I paused. You have to let the silence do its work.

“Say,” I said, “what do you think happened?”

Fork in the air as if he were thinking really hard, he puckered his forehead. Then he looked at me.

“I know,” he said.

YES!! I thought. I KNEW I could’ve been a cop.

“You do?” I asked, all Brenda Leigh-like.

“Yep,” he said, picking up a piece of bacon. “It was the wind.”

Yeah….only there wasn’t any wind.

But I didn’t bother.

Each day after that, my flower bed suffered assaults, all mysterious, all without witness. It’s as if there’s a vandal specifically targeting my side flower bed for destruction.

My family tires of my complaining about such a first-world problem. One of my elders suggested that perhaps I should move the dahlias. Others maintain that someday, there will be no kids playing in my driveway and I can grow all the darned flowers I want there.

Sure, they’re right. I certainly don’t want to go all “GET OFF MAHHH LAWN!!!” on any young ‘uns.

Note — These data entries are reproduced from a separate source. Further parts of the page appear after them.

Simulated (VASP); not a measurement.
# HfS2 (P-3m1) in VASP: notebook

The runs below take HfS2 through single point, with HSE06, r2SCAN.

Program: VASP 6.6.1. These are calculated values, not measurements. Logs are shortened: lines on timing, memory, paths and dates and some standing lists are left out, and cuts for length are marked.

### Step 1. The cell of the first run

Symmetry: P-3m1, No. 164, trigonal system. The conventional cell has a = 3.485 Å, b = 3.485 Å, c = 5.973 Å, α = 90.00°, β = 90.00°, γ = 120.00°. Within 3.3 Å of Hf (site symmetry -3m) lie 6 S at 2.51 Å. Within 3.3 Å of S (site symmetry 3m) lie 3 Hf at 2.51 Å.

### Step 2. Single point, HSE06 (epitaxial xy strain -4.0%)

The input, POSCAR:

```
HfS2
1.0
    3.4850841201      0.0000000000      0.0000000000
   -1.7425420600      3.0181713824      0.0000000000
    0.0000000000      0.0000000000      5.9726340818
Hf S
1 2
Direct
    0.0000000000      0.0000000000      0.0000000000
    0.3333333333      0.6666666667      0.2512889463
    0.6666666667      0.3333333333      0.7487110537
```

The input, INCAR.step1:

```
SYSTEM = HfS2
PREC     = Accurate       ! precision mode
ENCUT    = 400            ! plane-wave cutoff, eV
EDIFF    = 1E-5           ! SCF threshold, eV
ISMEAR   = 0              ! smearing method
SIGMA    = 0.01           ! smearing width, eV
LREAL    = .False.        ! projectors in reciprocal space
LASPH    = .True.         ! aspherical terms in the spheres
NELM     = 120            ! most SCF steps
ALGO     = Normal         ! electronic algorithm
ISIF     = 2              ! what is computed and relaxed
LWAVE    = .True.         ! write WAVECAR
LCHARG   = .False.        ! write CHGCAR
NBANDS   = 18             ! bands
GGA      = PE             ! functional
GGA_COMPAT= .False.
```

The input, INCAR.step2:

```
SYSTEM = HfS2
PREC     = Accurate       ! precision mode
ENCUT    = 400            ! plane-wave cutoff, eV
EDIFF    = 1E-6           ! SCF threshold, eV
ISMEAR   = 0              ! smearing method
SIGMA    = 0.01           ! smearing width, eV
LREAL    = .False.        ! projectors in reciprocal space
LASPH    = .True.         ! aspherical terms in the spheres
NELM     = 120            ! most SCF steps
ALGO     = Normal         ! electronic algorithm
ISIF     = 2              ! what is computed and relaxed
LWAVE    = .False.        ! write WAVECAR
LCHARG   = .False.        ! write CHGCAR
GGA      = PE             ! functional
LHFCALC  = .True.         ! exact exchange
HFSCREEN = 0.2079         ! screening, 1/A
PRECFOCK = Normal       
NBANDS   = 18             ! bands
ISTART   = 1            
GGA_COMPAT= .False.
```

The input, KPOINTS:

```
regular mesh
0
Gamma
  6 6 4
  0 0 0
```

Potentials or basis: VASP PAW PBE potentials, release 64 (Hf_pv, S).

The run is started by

However, when a body has asked and asked if the kiddos will be more careful and the basketball goal is MOVABLE, for Christ’s sake, I think I have a right to be upset when my flowers are destroyed.

So today, I struck first. I grabbed my pruners and cut most of the plants waaaaaaaayyyy back. Then I watered the bejesus out of them.

And I hid all the basketballs. For now.